Full Circle Magazine FR

Ceci est une ancienne révision du document !

In this series of articles, I will be building a text-based application with Free Pascal, using its text-based interface for user interaction. This will be combined with other, more modern, technologies such as database access using SQL and Web access with HTTP. The final aim of the project is to demonstrate how Pascal can be used to build a modern application, while avoiding the overhead associated with a graphical interface that uses a widget set such as GTK or Qt.

In the previous part of the series, we deviated a bit from Free Vision and went into the technical details on how to use the CURL library from Pascal to connect to an RSS feed on FCM’s content management system. At this stage, we know how to connect to the server and download an XML file containing a list of recent articles published on the web page. In this part, we will see how to parse the XML code to retrieve the information we are aiming for: issue numbers and download URLs. We will then put it all together, and update the database our application uses with fresh data from the Web.

Understanding the XML language

EXtended Meta Language (XML) is a simple text-based language that aims to structure data as a tree: each data element may have none, or several child nodes. On the other hand, each element must have a single parent element - except for a single node in the entire tree, which is then called the root element. Each element should open with a start tag, such as <element>. The corresponding ending tag would be </element>.

Perhaps an example may help. If we wish to codify a library, for instance, our root element will be the library itself. This library may then contain an element defining its owner, and perhaps another giving the date on which the data set was compiled. Finally, we will need to create an element for each book in the library, giving its title and author.
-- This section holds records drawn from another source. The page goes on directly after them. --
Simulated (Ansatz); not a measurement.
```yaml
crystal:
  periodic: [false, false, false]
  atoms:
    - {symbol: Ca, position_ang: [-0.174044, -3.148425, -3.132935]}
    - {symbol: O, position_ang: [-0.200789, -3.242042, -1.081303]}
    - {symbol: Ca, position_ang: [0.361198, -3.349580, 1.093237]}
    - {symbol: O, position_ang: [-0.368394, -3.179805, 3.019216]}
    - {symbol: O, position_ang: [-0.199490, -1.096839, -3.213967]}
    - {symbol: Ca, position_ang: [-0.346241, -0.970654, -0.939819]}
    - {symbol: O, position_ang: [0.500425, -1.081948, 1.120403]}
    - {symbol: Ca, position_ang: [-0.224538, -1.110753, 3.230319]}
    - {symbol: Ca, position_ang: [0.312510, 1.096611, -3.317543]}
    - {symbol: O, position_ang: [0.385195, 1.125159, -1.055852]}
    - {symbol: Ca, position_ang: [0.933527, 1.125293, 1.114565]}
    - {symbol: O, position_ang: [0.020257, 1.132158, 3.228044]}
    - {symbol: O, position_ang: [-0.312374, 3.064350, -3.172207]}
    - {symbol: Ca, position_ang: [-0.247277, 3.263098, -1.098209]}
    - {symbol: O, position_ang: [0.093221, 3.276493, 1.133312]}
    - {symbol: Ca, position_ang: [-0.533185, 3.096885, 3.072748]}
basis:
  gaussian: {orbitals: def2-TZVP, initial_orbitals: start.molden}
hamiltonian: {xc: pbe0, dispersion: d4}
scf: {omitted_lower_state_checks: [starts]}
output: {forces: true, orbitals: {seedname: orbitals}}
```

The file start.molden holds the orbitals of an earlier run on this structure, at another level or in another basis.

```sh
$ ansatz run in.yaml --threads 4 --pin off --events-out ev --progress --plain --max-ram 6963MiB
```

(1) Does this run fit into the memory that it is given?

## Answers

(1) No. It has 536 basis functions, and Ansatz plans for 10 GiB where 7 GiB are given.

The beauty of this scheme is that it may easily be adapted for different purposes in a flexible manner. For instance, in the above example, one of the books has been marked with a genre, while another has not.

Writing a program to transverse a data set in XML has its own challenges; luckily for us, the Free Pascal project has foreseen the use of a set of standard classes that may be implemented for our own purposes. Let us write a simple program that reads in an XML file, and outputs on screen each element name in sequence, or its value if it is a text element that simply contains text. To begin with, let us include the standard and XML classes and define our variables (previous page, bottom right).

The TFileStream will be used to access the XML file on our local disk, and make it available to a TXMLReader through an adaptor class, TXMLInputSource. The TXMLReaderSettings object is needed to pass parameters to the reader.

We begin by configuring the settings, basically telling the reader to ignore supplementary whitespace (actual spaces, but also line breaks and tabulations), and to use XML namespaces if available - though we will not need them here:

settings := TXMLReaderSettings.Create;

settings.PreserveWhiteSpace := false;

settings.Namespaces := true;

We access the file, and create a TXMLInputSource from the resulting stream:

f := TFileStream.Create('test.xml', fmOpenRead);

input := TXMLInputSource.Create(f);

Now (shown above) we can create our TXMLTextReader, and have it parse each element encountered.

Finally, let’s not forget to close the file stream neatly:

f.Free;

The code for the complete program is available at this link: http://pastebin.com/PtciSAQb .

Parsing our RSS feed in XML

In the last part of this series, we obtained the RSS for Full Circle Magazine using the CURL library. This is a piece of XML data, with the following structure. It has been cleaned up a bit to showcase relevant elements (shown below).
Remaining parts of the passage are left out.